OnePlus Devices Secretly Collecting IMEI, Phone Number, Carrier Name, And Other Sensitive Data

It seems that technology companies have yet to come around to the idea that users do not want them to essentially spy on them, collecting their data and doing as they please with it afterwards.

The latest example of a company getting user privacy all wrong is OnePlus, with the revelation that its smartphones collect data on its users.

According to security researcher Chris Moore, OnePlus devices collect data including the smartphone’s serial number and then transmit it to one of the company’s servers. While some of the data that is being collected is relatively mundane, including when a device is locked or unlocked and which WiFi networks it connects to, where OnePlus really gets things wrong is by collecting things like a device’s IMEI, phone number and other characteristics that mean all of the data collected can be identified as belonging to a particular user.

Moore’s blog post is receiving renewed attention this week after originally being posted back in January. According to Moore, the code that goes about the data collection is part of OnePlus Device Manager and OnePlus Device Manager Provider. In his blog, Moore says that for his particular phone, the services had sent off 16MB of data in 10 hours. Considering what this data comprises, that’s quite a lot.

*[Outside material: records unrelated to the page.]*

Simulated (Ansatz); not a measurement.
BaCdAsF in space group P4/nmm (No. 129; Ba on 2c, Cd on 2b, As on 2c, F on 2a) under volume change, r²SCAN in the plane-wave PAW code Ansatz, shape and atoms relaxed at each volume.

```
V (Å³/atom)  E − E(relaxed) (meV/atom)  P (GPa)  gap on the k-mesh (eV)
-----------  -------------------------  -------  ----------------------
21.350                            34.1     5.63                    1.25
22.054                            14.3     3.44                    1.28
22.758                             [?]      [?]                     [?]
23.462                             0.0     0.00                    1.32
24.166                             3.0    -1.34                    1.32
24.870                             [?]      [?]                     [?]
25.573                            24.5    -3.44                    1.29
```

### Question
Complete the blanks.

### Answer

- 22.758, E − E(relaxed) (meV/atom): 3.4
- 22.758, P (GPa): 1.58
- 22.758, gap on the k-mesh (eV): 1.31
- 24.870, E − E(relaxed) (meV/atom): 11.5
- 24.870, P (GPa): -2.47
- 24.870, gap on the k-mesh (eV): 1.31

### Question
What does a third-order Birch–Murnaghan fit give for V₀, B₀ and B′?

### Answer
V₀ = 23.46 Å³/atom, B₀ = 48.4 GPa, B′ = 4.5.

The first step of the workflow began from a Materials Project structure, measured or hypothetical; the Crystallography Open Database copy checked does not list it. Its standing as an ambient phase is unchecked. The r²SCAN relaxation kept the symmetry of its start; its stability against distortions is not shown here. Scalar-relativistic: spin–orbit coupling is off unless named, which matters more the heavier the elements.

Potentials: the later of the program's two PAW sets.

OnePlus released a statement explaining what the data is, confirming that it does indeed send data to an Amazon server.

We securely transmit analytics in two different streams over HTTPS to an Amazon server. The first stream is usage analytics, which we collect in order for us to more precisely fine tune our software according to user behavior. This transmission of usage activity can be turned off by navigating to ‘Settings’ -> ‘Advanced’ -> ‘Join user experience program’. The second stream is device information, which we collect to provide better after-sales support.

The fact this can be turned off is obviously a good thing, and we strongly suggest that might be something that that you want to consider if you own one of OnePlus’ OxygenOS-powered Android phones.